Posted on 05/26/2006 3:05:10 PM PDT by indthkr
WASHINGTON The nation's leading engineering group expressed disappointment with immigration legislation approved this week by the Senate. The controversial Senate immigration bill includes a provision raising the cap on H-1B visas for highly educated temporary workers by 50,000 to 115,000 per fiscal year. It also provides exemptions from both H-1B and employment-based, or "green card," visa caps for foreign workers with advanced degrees in science, technology, engineering or mathematics.
High-tech and business groups lauded the bill as a boost for U.S. competitiveness.
But the IEEE-USA criticized the measure. "We dont understand why the Senate wants to expand a program that numerous government reports have found leaves U.S and foreign workers open to exploitation," IEEE-USA President Ralph Wyndrum, Jr. said in a statement released on Friday (May 26). "Fraud, abuse and misuse of the visas is rampant. The program should be fixed before it is expanded."
Moreover, Wyndrum said "the bill opens the spigot on numerous skilled visa categories. The question is how many high-tech workers can the United States absorb annually without driving up unemployment and driving down wages?"
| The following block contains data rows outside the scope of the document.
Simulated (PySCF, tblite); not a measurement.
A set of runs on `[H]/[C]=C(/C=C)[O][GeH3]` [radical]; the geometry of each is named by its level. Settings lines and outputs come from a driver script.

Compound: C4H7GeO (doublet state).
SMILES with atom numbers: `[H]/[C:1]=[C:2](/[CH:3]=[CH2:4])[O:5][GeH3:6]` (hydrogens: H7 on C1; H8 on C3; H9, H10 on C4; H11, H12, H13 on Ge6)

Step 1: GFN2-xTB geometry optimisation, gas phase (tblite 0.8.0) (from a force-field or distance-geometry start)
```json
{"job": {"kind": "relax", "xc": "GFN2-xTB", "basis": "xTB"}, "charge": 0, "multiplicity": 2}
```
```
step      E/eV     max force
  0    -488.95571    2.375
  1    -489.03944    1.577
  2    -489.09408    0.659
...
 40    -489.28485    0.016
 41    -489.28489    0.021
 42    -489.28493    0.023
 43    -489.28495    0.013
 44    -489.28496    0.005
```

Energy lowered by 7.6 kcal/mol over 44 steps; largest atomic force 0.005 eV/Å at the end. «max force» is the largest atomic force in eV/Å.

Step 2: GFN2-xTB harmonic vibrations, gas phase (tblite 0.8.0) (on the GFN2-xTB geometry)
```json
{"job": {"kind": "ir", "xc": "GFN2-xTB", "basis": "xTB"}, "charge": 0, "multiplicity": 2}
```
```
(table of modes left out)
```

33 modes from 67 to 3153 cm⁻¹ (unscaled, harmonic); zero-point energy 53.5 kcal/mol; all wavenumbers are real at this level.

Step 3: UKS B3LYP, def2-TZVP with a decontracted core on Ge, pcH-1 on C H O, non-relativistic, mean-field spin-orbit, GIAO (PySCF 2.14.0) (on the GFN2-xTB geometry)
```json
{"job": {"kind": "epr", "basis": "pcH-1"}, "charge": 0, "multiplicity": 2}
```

The House has approved a much tougher version of the comprehensive immigration bill. Observers said it remains unclear whether a House-Senate conference can resolve political differences over immigration reform.
Assuming the House rejects the Senate bill as I expect, we need to enlist the engineers and programmers in our 2006 election fight.
They're just taking the jobs Americans won't do. That's what they said when it was someone else's jobs. Suck it up.
Foreign workers with advanced degrees in science, technology, engineering or mathematics are not the problem.
IEEE seems worried about domestic engineers not having jobs, but I read somewhere that as a lot of engineers reitre, there is a huge gap between the number of engineers and scientists needed and available.
So allowing highly educated people to come in is healthy for the country and the economy.
If the H1-B quotas should be raised, that raise should probably be more modest to start with and future increases should be determined with consideration to unemployment in the affected industries.
Also, I believe, the HI-B visa holder should not be made to arrive here as an indentured servant of their sponsor.
They should be able to apply themselves for an H1-B, given 90 days upon arrival here to find a job and be free afterwards to find an alternate employer any time during their H1B term that they feel impelled to do so.
That would prevent employers of H1-B visa holders from using them as captives, holding down their wages at the cost of not employing others who are already here.
The competition between H1-B visa holders and those already here would be more equalized.
"The nation's leading engineering group..."
A biased statement to be sure, and then I noticed the article was published by the EE Times.
The more likely scenario is the House winning the battle in conference and that bill being filibustered in the Senate.
Right...I intereviewed THREE Indians today for jobs (at my bosses direction). They are dirt cheap, and will be replacing my American co-workers in the next year or so. THe first one lied on his resume (Said he had been working with JDBC and EJBs for 13 years -- unfortunately, EJB's weren't even dreamed up at the time he had supposedly been working with them for over 4 years already).
It is pitiful how this government is selling us out.
U.S. faces decline in engineers as student programs grow overseas
February 2004
http://www2.jsonline.com/bym/news/feb04/207825.asp
Stan Jaskolski, dean of the College of Engineering at Marquette University, says there have been 100,000 fewer engineering students in the past decade, according to the 2002 National Science Foundation's Science Engineering Indicators report.
"It's a growing national problem. Virtually every college of engineering has experienced declines," Jaskolski said.
As enrollment in U.S. undergraduate programs falls, China produces over half a million engineers a year, with India close behind, Gray said.
Shortage anticipated
Lynn Arts, recruiting manager for Johnson Controls, said the engineering industry anticipates a 27% shortage in engineers by 2005.
After about 30 minutes the kid realized he was being interviewed for a non-technical position and I spoke up. 'Your resume was all lies, the code you submitted was all cut and pasted from MSDN without so much as search and replace variable renaming. Further you asked for twice what you would have been worth if it was all true. Marketing saw this and realized you had a future. How do you feel about slave wages?'
It was worth wasting the marketers time just to hear the sound of his voice cracking with stress.
Therein lies the issue. We need to outsource our politicians and their flunkies (oops, probably meant advisers) before we outsource our science.
That said most H1Bs I've worked with are just barely competent. But they put in the hours like they would get sent back to hell if they did'nt please the PHBs.
tech ping
LOL I like it!
99% of them want to live here permanently. They are willing work as an H1B indentured servant for 5 years to get their green card. Is this true?